Indian Institute of Technology(IIT) Madras, the University of North Texas and the US Army Research Laboratory researchers together have developed an engineered magnesium alloy which is being believed to replace aluminium and steel in automobile manufacturing, making them more fuel efficient.

According to the researchers, the current industrial application of the wrought magnesium alloy in framing components are very limited due to their poor strength, yield strength asymmetry, poor ductility and lack of high strain rate superplasticity, despite of being two third of the density of the aluminium and one third of the density of the steel. 

Associate Professor of the Mechanical Department of IIT Madras, Mr. Sushanta Kumar Panigrahi said that the engineered magnesium alloy is strong, highly ductile and its high strain superplasticity can somehow reduce the overall manufacturing time, cost and efforts.

He also added that due to the lightweight of the material, it will help in lowering the carbon footprint of the vehicle. Along with that it will increase the fuel efficiency of the manufactured vehicles.

He also said, “ Taking into account the convincing requirements for affordable utilization of scarce energy resources and to control the carbon emissions of automobiles and aviation units, manufacturers are searching for an alternative advanced light-weight structural materials, where the wrought magnesium alloy can be a future resource. 

This Research has also been published in the reputed journal named “Material Research Letters”.

Magnesium Alloy containing rare Earth materials like Gadolinium(Gd), Yttrium(Y) and Zirconium(Zr) were used by the researchers to conduct a thermomechanical processing technique to obtain an ultrafine-grained version of this alloy.

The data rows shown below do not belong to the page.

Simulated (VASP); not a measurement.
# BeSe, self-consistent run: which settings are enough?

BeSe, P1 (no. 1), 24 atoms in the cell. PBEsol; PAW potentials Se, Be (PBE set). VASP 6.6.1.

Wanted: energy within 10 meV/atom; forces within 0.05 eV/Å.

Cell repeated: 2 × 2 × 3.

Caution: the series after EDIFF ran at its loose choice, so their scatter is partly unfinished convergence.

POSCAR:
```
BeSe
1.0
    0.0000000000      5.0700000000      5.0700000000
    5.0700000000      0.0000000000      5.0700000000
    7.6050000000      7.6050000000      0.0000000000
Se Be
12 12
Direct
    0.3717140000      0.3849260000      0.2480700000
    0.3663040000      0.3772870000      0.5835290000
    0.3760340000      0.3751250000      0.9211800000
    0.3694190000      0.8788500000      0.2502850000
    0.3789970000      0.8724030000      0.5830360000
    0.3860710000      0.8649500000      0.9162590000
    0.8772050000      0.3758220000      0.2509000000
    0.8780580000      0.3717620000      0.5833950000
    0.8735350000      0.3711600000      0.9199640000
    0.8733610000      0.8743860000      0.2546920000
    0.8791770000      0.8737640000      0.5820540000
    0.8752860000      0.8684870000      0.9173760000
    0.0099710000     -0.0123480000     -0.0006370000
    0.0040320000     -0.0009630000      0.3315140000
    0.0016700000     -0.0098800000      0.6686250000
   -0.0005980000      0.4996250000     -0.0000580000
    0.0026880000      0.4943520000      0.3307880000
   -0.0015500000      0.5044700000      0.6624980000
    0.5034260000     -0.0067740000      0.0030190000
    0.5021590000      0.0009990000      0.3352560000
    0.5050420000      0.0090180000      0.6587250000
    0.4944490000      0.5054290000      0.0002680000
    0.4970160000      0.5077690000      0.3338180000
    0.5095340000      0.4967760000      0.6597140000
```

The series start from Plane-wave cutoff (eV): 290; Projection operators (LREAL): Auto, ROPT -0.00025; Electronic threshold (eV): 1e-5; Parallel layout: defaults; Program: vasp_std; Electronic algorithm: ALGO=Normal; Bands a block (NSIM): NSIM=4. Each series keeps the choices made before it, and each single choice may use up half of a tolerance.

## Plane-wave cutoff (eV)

Thereafter, the team engineered the nano-precipitates and thermally stable nano metallic compound in the ultra-fined magnesium alloy, which led the team to achieve the highest combination of strength ductility and the highest strain rate superplasticity among all the magnesium alloy present till date on Earth.

The team of researchers said that they are now constantly trying to increase the load bearing capacity of the alloy through microstructural engineering and metal processing. 

After this achievement, the team is now going to apply the same strategy to other magnesium and metallic alloys with an intention to find the highly efficient and strong material with better performance.